Okinawa Dreams #2: Guam Leads the Way

My trip to Okinawa is a solidarity trip, a networking trip, and in many ways a research trip. It is different than my trips in the past to South Korea and Hiroshima and Nagasaki, because this time I am travelling with a large delegation from Guam. We are all friends and have worked together before on various activist projects and so the time of travelling and waiting passes fairly easily since we always have things to talk or joke about.

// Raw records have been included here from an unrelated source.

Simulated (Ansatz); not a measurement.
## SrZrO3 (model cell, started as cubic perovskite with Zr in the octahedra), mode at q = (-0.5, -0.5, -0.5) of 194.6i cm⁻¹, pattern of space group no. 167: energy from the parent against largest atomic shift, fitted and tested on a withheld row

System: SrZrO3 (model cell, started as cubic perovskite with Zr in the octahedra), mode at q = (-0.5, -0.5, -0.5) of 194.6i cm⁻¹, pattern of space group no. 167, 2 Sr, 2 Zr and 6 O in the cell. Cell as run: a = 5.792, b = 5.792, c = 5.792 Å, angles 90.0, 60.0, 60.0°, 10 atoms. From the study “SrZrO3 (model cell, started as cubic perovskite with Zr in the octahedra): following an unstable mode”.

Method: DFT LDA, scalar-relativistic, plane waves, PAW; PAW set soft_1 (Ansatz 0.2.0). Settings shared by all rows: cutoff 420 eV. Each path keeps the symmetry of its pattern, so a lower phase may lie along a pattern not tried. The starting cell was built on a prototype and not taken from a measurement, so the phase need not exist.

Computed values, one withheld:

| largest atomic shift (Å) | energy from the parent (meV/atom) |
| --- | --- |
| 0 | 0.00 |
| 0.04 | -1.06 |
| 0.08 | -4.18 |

One issue which Guam was discussing a great deal when we left, that we have carried with us as we've come to Okinawa, is the recent lawsuit by Dave "Arnold" Davis, suing the Guam Election Commission in Federal Court for not allowing him to register to vote in a self-determination plebiscite. Davis has been threatening this for years, and even tried to get the US Department of Justice to investigate a few years back. They declined. The timing of the lawsuit was no doubt spurred on by the recent revival of decolonization efforts at the Governmental level. For the first time in more than a decade, self-determination and decolonization are on the political table, and while at this point it is pinat rhetoric, the momentum could build, and we could be on the verge of a political status vote in the the next few years. American apologists in Guam, such as Davis, are no doubt concerned, not really because they believe Guam will vote to sever ties with the US, but more so because of the principle of the thing. They refuse to give even an inch of US power over anything, even if it is a simple vote, which on the legal, intellectual and moral merits you cannot argue against. Such is the definition of an apologist. Someone who as the First President Bush noted, will not apology for the US, no matter what the facts are.

For a few days, my blogs had thousands more hits than usual because apparently conservatives were using this blog as an example of the anti-American rhetoric and hatred that Davis is up against in Guam. From messages boards, to blogs, to The National Review, conservatives across the US were clicking on a link that led them here. If my blog allowed anonymous comments I probably would have gotten a thousand terrible conservative cuts to death, with people who had no idea what they were talking about, but simply read something that they didn't like (or were supposed to be enraged at because of how it was presented), and wanted to mouth off about it and connect it to feelings of how they feel like this represents how America is heading in the wrong direction and if THEY were still in charge, it wouldn't.

There has been so much talk about this for the past few days, and although those of us who believe in the self-determination plebiscite as mandated by Guam law na'triste este na asunto. Sa' achokka' mamfitme ham gi i hinenggen-mami, mampos dangkalo yan fotte i US, ya anggen ma kontra ham, ai adai. Sina puru ha' dinimalas para Hami. Siha Goliath, yan Hami dikike'na kinu Si Dabit.

After reading so many articles attacking the self-determination law, all of which contained little to no knowledge or understanding about Guam, I was surprised to find yesterday a random article from a non-local website that actually supported in principle the self-determination law. The article was sent by way of the Reality Zone blog. It comes from a website I have been a longtime supporter and follower of Antiwar.com. My blog has been linked there a few times and I was even quoted once in an article posted there in 2006. The author is Justin Raimondo, who is a libertarian and as such occupies a pretty consistent conservative philisophical and political position, which puts him at odds with almost everything that self-proclaimed political party and cultural conservatives profess to hold dear.

I'll paste the article below for those interested. He is not very knowledgeable about Guam, but at least he looks at the self-determination argument through the legal framework it should be viewed through. Most opponents of the self-determination law see it as deprived rights to people, the rights to an election. Yet the purpose of the election is clearly to exercise a right that is not meant to be held by just anyone who lives in a certain place. If you look at it only through the idea of discrimination and that everyone who lives in a place should have equal rights and the same stake, you are probably ignoring history for very convenient reasons. You are working to cover up the historical inequalities and injustices that the process is meant to finally resolve.